No, people opposed to parsers gave up responding in these topics because it almost always ends with them being piled on, why would anyone willingly do that? Me? I'm a Paladin, getting piled on is kind of our thing.
Nothing has changed, parsers are still an invitation to abuse, and it's not like we need more of that. The argument usually ends up coming down to some people willing to be open to optional, personal parsers - so that those who wish to parse their data can; vs those who want personal and party parsers that are always there and available to all - so that they can flag people who don't perform to their standard. Generally someone throws in some BS about some kind of utterly subjective (but they talk like it's completely objective) standard of badness. Things descend from there.
Personally I could do with out Parsers, but I have no issue with personal, private parsers that individual players can use to sharpen their performance, if they want to. Anything more than that I do not want. I also believe that parsers create tunnel vision with players feeling that they have to hit a specific DPS number to the point of standing in stupid to maintain positionals and not lose out on a move or timing because of dodging. This is not good play and puts more stress on tanks and healers. Further I think that parsers only really matter to players challenging hard content since everything else can be completed with average play. So for someone looking to get into raiding, I could see an argument for a personal parser that they can use to improve their personal performance.

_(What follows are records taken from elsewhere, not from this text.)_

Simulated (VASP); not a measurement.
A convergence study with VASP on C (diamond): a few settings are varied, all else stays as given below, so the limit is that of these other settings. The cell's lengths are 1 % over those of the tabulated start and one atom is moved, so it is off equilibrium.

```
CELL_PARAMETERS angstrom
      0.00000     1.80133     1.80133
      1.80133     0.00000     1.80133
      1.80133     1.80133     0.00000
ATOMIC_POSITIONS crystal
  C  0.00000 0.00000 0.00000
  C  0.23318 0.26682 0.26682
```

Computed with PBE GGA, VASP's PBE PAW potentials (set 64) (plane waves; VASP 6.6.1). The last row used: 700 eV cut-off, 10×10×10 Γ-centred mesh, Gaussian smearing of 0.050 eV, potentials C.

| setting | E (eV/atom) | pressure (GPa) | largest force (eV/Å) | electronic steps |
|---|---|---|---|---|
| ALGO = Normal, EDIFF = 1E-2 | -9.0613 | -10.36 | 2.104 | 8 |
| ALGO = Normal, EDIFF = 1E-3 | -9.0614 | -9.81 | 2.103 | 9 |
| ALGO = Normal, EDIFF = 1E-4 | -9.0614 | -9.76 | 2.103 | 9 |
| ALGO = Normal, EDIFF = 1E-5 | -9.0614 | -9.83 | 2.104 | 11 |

On the flip side any good player knows whether they are doing decent damage or not, and they don't need some kid with a calculator trying to tell them how to play. A good player already learned the rotations, an any dips in their performance are going to be due to actually dodging AoEs, operating mechanics, status attacks such as Paralyze or minor timing changes of button presses - none of which a parser can help with.
In fact, the most help that a parser is, is telling you if you are able to execute an optimal rotation. You can figure that out without a parser, on an attack dummy or playing the game and watching what happens, or - read the battle log and do some basic math. But I understand that people say the parser makes it easier.
However, the salient point here is that the primary argument around parsers comes down to the difference between people who want to be able to see other players numbers and people who do not. It's not so much whether people agree with parsers as such, it's about whether the data should be personal or public. That isn't a parser discussion, that's a discussion about a whole other kettle of fish. Unfortunately, it's generally conflated with pro/anti parser arguments.
I think that many who are against the inclusion of a parser would agree to a compromise where parsers were implemented and are personal, and not public, and most certainly not mandatory. But I suspect that most pro-parser folks would not compromise to that degree because the fundamental thing they want is to be able to have access to someone else's parser numbers so that they can identify who they think is 'bad'. Regardless of how people try to argue, that it's about helping others to improve, the inescapable issue is this. With or without a parser, with or without a coach, with or without being berated over performance, players who want to improve will seek ways to improve and players who do not, will not. Parsers won't change that.